The U.S. dollar is becoming worth less and less each day. In the morning paper market analysts make predictions about the stock market and how it is about to crash. People are defaulting on their credit cards and bankruptcies are soaring. And everywhere you hear of folks who are on the verge of losing their homes to foreclosure.
For the U.S. consumer, buying a home is supposed to be the American Dream coming true. But many of us bought into an illusion. We thought we could have it all. We’d have the nice house and car, put the kids through college, take vacations—life is supposed to be good. No matter if the mortgage payments are a little steep. We’ll figure out how to handle those interest increases when they come. There will be pay raises, promotions, a second job if need be. We want to believe that, believe we can afford things and pay later.

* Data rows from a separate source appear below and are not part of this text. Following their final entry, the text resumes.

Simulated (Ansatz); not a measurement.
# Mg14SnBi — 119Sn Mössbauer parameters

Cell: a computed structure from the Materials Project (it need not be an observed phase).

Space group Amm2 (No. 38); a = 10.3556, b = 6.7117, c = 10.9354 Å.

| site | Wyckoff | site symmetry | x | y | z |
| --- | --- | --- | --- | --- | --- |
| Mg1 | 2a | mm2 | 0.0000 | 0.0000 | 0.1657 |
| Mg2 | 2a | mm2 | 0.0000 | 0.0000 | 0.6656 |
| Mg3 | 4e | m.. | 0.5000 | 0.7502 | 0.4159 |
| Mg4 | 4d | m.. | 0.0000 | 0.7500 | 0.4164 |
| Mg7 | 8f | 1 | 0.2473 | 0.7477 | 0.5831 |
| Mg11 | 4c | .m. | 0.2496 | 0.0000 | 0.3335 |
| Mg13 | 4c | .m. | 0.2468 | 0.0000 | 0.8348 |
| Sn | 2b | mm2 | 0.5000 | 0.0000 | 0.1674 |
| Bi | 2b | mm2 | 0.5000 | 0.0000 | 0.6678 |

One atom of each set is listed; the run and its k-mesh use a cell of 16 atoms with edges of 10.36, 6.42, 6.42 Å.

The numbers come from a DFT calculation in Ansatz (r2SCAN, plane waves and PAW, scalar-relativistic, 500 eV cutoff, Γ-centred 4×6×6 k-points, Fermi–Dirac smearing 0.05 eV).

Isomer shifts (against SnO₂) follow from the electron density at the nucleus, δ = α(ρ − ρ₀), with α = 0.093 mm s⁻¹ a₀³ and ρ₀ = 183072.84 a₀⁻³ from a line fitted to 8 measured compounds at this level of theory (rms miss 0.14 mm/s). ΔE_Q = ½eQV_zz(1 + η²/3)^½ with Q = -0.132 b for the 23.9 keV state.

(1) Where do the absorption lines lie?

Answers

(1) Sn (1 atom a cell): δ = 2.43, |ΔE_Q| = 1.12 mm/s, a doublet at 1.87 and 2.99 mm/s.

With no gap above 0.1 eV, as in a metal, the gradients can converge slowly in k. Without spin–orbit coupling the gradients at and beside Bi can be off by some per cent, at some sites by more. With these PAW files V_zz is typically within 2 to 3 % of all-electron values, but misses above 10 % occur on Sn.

But many of us are realizing that we were sold a bill of goods by some pretty shrewd operators. The snake oil salesman has been here and is long gone down the road. As it turns out, we can’t actually have it all. There is always a price to be paid somewhere down the line when we get something too easily. Some commentators compare the mortgage lending situation with walking into a casino where the dice are loaded and the odds are stacked in favor of the house. It was too good to be true. And we signed on too easily.
The old saying, Caveat Emptor, “Let the buyer beware” would have been the best advice to heed, but many of us weren’t listening to wiser voices. And often, wiser voices are drowned out by those who want to make a buck at our expense, at the expense of our children’s future.
Home loans were issued to people who clearly could not afford them. Financial institutions issued loans without requiring any documentation proving that the borrower could afford such a loan. It was all so easy.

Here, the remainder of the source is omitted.